Buy in the UK | Buy in Canada

Angie is turning thirteen in the summer of 1984 and she has just been booted out of her father's loft in New York City and sent back to her mother in the small upstate town of Whitman, NY. The father is also anticipating a birthday - his 40th - and is attempting to deny the inevitable by sharing his loft with a girl only a few years older than his daughter. Meanwhile, Angie's mother is trying to treat her post-divorce blues by answering kinky sex ads in the local shopper.

Ross is also twelve and has family problems of his own. His mother is dying of an unspecified illness and has been an invalid for years; his father is Whitman's Chief of Police, a position that until recently had not required a great deal of his attention, the crime rate being what it was. But now, all of a sudden, a serial killer is loose, terrifying the townsfolk. Like a character in one of those urban myths, he peeps through windows or into cars, catching people engaging in enthusiastic, if not always conventional, sex. He then videotapes the action and kills one of the participants, leaving the tape behind. As a result, Ross's dad isn't home much.

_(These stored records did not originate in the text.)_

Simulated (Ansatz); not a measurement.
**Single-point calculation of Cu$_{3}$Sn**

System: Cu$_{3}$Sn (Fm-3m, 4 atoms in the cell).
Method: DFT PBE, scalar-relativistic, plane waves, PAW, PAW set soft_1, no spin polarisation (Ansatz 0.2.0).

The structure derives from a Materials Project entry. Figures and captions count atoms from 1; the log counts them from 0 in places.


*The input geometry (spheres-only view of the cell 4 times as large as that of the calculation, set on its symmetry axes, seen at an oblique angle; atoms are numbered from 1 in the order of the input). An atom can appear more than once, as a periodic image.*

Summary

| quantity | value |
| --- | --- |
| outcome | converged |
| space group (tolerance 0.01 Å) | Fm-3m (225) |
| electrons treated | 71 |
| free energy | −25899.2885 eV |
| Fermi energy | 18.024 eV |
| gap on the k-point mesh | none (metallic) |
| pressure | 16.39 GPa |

SATAN LAKE is the product of a husband and wife, native New Yorkers, who, the book jacket tells us, work side by side in their Paris flat where they have lived for more than twenty years. A Foreword gives some hint to their collaborative style. One of them writes from the point of view of Angie, the other will be the omniscient narrator. Together, the accounts will produce something as close to what really happened as they can.

The result is rather less successful than it might be. The narrative skips back and forth through time for no especially good reason, while the shifts in point of view are similarly disruptive. Angie sounds like Holden Caulfield, if Salinger had written him thirty years later. The omniscient narrator sounds, well, omniscient.

The chippy style and time manipulations obscure the fact that the book doesn't seem to be about very much. We learn fairly early the identity of the killer; we do not, alas, really learn why he does what he does. We get some notion of injured innocence (cf. Salinger), but none of it really comes together. And the less said about the climax the better, though it does, in classic serial killer movie style, involve a pathetic fallacy of outrageous proportions. All in all, a curiosity rather than a compelling study in either evil or innocence.